Last week, I considered the requirements of corporate boards in selecting the board chair and in succession planning. This week, I address tough decisions corporate boards make.
When students in my leadership class asked leaders what their toughest decisions were, they usually cited decisions involving people. In fact, except for individuals dismissed for ethical, policy, or legal reasons, if demoting or firing people comes easily, then you aren’t an exemplary leader. Yet, governing board members must make such decisions.
When placed in the situation where a demotion or dismissal of a person is required, do you recall a scene from the movie, The Wizard of Oz? I do!
Toward the end of the movie, accompanied by Scarecrow, Cowardly Lion, Tin Man and her dog, Toto, Dorothy returns victoriously to the Emerald City with the broom of the Wicked Witch of the West, anticipating the Wizard will grant them their wishes. Cowardly Lion wanted courage, Scarecrow wanted a brain, Tinman wanted a heart, and Dorothy wanted to return safely to Kansas with Toto.
When the entourage arrived for its audience with the Wizard, Toto pulled back a curtain, exposing the Wizard as an ordinary man. Seeing this, they realized their hopes and dreams would not be fulfilled. Immediately, Scarecrow said to the Wizard, “You humbug!” Chagrined, the Wizard responded, “Yes, yes, exactly so, I’m a humbug.” Then, Dorothy exclaimed, “Oh! Oh! You’re a very bad man.” To which the Wizard responded, “Oh, no, my dear. I, I’m a very good man. I’m just a very bad wizard.”
It’s very difficult to convey the message someone is being removed from duty without it being taken as a personal criticism, rather than a result of the person’s job performance or an elimination of the job. Separating self from job is very difficult for many people. Too many identify with the titles on their business cards. Being a very good person doesn’t guarantee an individual is a perfect match for the position the person holds. As a result, it’s essential for the leader to convey empathy in the process of removing a person from a particular job. Efforts should be made to find another position for the person; if no such position is available and a separation is required, then assistance in finding another position should be provided. However, from my experience, there’s no way to avoid hard feelings when you demote someone or terminate someone’s employment. For governing boards, if such an action occurs, it’s likely to occur with the CEO being replaced.
Rarely should a removal decision come as a surprise to the person being removed from a position. However, even after multiple counseling and feedback sessions, some will miss the messages delivered to them over extended periods of time and will be stunned; they aren’t like the Wizard of Oz, who knew he was ineffective.
RUSSELL: Early in my tenure on my first board of directors, in a meeting of independent director, I learned that a majority of the board members wanted to remove the chairman, Eugene C. Gwaltney. When I asked how the message of the removal of the chairman would be handled, I was told Gwaltney would be invited into a meeting of independent directors and informed of the action being taken. I said, if I were in his position, I’d want someone to meet with me privately and deliver the message. When no one offered to do so, I volunteered to deliver the message.
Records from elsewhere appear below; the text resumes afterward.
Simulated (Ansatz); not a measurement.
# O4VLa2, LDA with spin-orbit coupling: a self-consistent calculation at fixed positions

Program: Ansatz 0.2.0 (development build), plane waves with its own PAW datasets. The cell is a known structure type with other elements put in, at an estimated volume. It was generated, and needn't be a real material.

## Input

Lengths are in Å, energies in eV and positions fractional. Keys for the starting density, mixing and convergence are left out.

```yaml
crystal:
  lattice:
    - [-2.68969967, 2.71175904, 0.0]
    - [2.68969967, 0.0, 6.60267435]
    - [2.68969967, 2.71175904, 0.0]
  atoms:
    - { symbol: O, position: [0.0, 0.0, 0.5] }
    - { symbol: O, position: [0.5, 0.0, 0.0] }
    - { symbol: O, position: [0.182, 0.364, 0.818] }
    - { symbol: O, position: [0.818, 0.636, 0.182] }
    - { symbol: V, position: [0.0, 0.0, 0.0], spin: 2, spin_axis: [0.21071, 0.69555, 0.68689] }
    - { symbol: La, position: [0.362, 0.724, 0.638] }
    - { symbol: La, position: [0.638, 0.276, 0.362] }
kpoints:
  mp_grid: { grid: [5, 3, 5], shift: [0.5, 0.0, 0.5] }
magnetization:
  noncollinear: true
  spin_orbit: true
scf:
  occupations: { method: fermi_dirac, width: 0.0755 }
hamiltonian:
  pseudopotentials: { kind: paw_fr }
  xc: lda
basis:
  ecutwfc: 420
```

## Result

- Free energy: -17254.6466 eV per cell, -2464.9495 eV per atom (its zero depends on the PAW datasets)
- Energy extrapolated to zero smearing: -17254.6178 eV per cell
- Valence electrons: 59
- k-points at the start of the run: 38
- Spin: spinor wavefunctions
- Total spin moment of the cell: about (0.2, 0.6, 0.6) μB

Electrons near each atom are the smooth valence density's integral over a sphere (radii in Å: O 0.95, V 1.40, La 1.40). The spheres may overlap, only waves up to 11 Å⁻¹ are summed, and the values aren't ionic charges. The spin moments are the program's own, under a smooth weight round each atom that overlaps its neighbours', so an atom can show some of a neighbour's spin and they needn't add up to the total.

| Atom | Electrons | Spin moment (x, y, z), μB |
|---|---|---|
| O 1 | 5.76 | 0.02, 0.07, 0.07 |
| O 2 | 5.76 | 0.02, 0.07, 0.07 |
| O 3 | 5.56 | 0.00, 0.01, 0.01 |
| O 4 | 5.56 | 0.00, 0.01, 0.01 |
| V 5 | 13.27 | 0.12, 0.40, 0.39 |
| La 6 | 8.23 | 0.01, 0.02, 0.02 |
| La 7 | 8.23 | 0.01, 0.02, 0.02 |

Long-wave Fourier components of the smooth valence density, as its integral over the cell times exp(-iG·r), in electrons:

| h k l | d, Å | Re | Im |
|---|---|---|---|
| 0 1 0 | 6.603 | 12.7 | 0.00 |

On Super Bowl Sunday, January 31, 1993, I traveled to Alexander City, Alabama, where Russell Corporation was headquartered, called Gwaltney, and said I needed to meet with him. In our meeting I told him the board’s decision and said I asked if I could deliver the message privately, not in a meeting of independent directors, because of the respect and affection I had for him. He gave me a big hug and thanked me for doing so. It was a very difficult and emotional time, but I wanted Gwaltney to know I thought he was “a very good man” and I loved him.
We replaced Gwaltney with John C. Adams, who was currently the president and CEO. After a few years, we replaced Adams with Jack Ward, formerly with Sara Lee Corporation. Ward led the effort to move the corporate headquarters from Alexander City to Atlanta. However, he was unable to maintain profitability for the company in the face of rapid movement of manufacturing offshore and/or outsourcing manufacturing.
In the end, the Russell board opted to sell the company to Berkshire Hathaway. Warren Buffett had a strong track record and a reputation for seldom selling businesses he acquired. With the exception of most members of the executive team, a majority of staff members and operating personnel continued to be employed. The Russell operations were placed under the leadership of Fruit of the Loom, a related company acquired by Berkshire Hathaway.